As regards the upstream, for how long can we survive the lack of investment, as the IOCs have not been investing in last few years?
This question takes us back to the PIB. The IOCs are not investing much because of uncertainty, which the passage of the PIB is supposed to clear up. There is fundamental interdependence between Host Countries and the Multinational Oil Companies in the development of natural resources, but the interests of these two parties differ much but only converge on resource production- sharing. Two other major stake holders are the National Oil Companies and the Host Communities. The fact that oil and gas resources are vested in the Federal Government of Nigeria does not exclude the Host Communities as major stakeholders. These communities bear the brunt of environmental degradation (acid rain, oil spillage, foul air and water) that usually attends resource extraction and refining processes. Speaking of, the need for environmental remediation in Host Communities and environmental justice for those that bear the brunt!
A successful negotiation of the PIB will take into account of these interests, which I will briefly narrate here. Let us commence with the Host Country’s interests. Nigeria is characterized by high population growth, excessive unemployment, low per capital income, a low level of economic development (reflected in a lack of social services and resources), a low quality of education, and short life expectancies). Given this setting, the critical concern of government should be economic growth. As a major oil exporter, oil E & P activities should secure a reasonable tax base for the government, revenue from the world oil market, capital for economic expansion, and employment and income for individual workers. There are other economic, social, and political factors of interest to the Host Country. These include acquisition of technology and expertise from foreign oil companies, increasing local content in supplies and other forms of contracting, access to foreign markets, infrastructure development in the course of E & P activities, such as roads, communications, port facilities, etc. Few developing countries have the capital, technology and trained personnel necessary to develop oil reserves, and so must rely to varying degrees on foreign investment by the MNOCs. The FDI offered by the MNOCs provide the Host Country with technology, managerial and technical expertise, and a reduced vulnerability to downturns in the world’s economy, and with capital. FDI also provides the opportunity to shift the responsibility of building and maintaining the requisite support services and infrastructure facilities to the MNOCs. Therefore, it is in the interest of Host Countries to maintain this historical interdependence with the MNOCs.

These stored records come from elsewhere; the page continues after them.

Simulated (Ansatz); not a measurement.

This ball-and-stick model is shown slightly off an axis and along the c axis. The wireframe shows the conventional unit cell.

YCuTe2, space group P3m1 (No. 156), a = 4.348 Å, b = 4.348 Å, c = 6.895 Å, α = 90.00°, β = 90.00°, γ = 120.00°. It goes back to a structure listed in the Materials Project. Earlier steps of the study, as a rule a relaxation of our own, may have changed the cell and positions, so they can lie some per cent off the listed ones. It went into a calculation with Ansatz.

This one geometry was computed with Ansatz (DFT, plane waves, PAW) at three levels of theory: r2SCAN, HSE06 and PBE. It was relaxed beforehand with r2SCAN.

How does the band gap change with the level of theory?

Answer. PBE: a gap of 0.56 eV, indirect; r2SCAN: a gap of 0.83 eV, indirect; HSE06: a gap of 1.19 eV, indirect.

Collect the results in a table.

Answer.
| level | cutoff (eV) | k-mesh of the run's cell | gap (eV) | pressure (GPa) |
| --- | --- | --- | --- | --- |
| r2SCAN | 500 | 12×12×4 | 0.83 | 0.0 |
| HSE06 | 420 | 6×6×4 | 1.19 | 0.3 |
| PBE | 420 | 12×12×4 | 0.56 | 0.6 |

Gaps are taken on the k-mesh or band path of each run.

The MNOCs interests are principally driven by the characteristics of petroleum E & P operations. There is a considerable lag between an investment in a petroleum prospect and the realization of any profit from the enterprise. E & P operations is capital – intensive and frequently entails the creation of a robust infrastructure before actual extraction can take place. These operations are also high- risk in nature (the existence, extent and quality of oil reserves; production costs; and world crude oil prices are all difficult to determine well in advance). Therefore profitability is never assured. Generally, most MNOCs tend to improve their profitability by improving the crude oil which accounts for why they get involved in the entire value chain of the industry. Also hydrocarbon reserves are finite, so MNOCs must continually acquire new reserves which again are capital – intensive. The fiscal incentives available in different oil producing countries tend to determine where the MNOCs sink their oil rigs.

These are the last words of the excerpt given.